BIND 8.2.3 verus 9.x.x ?? in production

Nate Duehr nate at natetech.com
Tue Mar 20 18:31:23 UTC 2001


On Mon, Mar 19, 2001 at 09:01:49PM -0500, Kevin Darcy wrote:
> To be brutally frank, I wouldn't trust my production servers to BIND 9 just
> yet. There have been too many recent reports of lockups and crashes to make me
> comfortable switching. But then, perhaps we are a little more conservative
> than most, around here. Also, we have no need yet of advanced features like
> DNSSEC and IPv6 compatibility, and since our servers are nowhere near
> capacity, multithreading doesn't really buy us much either (not to mention the
> fact that most of our nameservers are running older versions of Solaris that
> probably couldn't multithread properly anyway).
> 
> As always, though, YMMV (Your Mileage May Vary). If you need BIND 9's new
> features and your risk threshold is slightly higher than ours, maybe it might
> be worth it for you to go to BIND 9. The latest version, I understand, is
> 9.1.1 release candidate 5 (9.1.1rc5 for short).

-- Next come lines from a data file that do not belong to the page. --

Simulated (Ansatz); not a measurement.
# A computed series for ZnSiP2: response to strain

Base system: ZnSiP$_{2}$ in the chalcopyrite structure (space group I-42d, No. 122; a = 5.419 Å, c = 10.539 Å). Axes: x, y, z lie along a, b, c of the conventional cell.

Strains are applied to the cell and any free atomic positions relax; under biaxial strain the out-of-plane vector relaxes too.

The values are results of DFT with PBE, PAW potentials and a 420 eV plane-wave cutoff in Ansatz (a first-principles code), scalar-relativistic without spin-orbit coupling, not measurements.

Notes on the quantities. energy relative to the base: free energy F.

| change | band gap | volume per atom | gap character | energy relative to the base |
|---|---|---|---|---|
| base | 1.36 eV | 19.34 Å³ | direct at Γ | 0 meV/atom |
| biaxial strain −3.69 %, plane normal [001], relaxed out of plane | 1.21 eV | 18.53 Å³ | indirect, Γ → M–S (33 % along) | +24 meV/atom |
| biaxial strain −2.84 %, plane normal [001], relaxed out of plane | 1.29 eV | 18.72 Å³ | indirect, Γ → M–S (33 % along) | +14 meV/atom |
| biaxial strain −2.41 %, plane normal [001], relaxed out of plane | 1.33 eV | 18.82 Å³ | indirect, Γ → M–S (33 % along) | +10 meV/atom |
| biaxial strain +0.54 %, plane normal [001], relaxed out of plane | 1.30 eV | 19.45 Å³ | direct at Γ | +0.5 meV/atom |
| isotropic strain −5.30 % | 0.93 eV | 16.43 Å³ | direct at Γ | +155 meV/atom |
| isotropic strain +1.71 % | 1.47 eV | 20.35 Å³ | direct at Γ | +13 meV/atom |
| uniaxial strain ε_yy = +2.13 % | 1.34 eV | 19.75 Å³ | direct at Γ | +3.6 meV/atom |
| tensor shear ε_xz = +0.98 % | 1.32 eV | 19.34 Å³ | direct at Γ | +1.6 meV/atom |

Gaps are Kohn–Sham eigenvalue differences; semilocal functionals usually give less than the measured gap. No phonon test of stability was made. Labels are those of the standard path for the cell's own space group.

I agree with Kevin, but it has more to do with the 41,000 queries one of
my servers took in 40 seconds last weekend than anything.  :-)  How did
I know?  Well, the firewall wasn't too happy with that... let's put it
that way... and I'm sure that server will break the 2000/sec mark
sometime this year.  Maybe.  Er, ummm.  :-)

I also think calling it BIND 9 is a misnomer.  It's NIND 1.1.1rc5,
not BIND 9.1.1rc5.  (NIND = Nominum Internet Name Daemon -- Berkeley's
not really all that involved anymore, are they?)

When you look at it in that light... I'll stick with 8.x.x for now.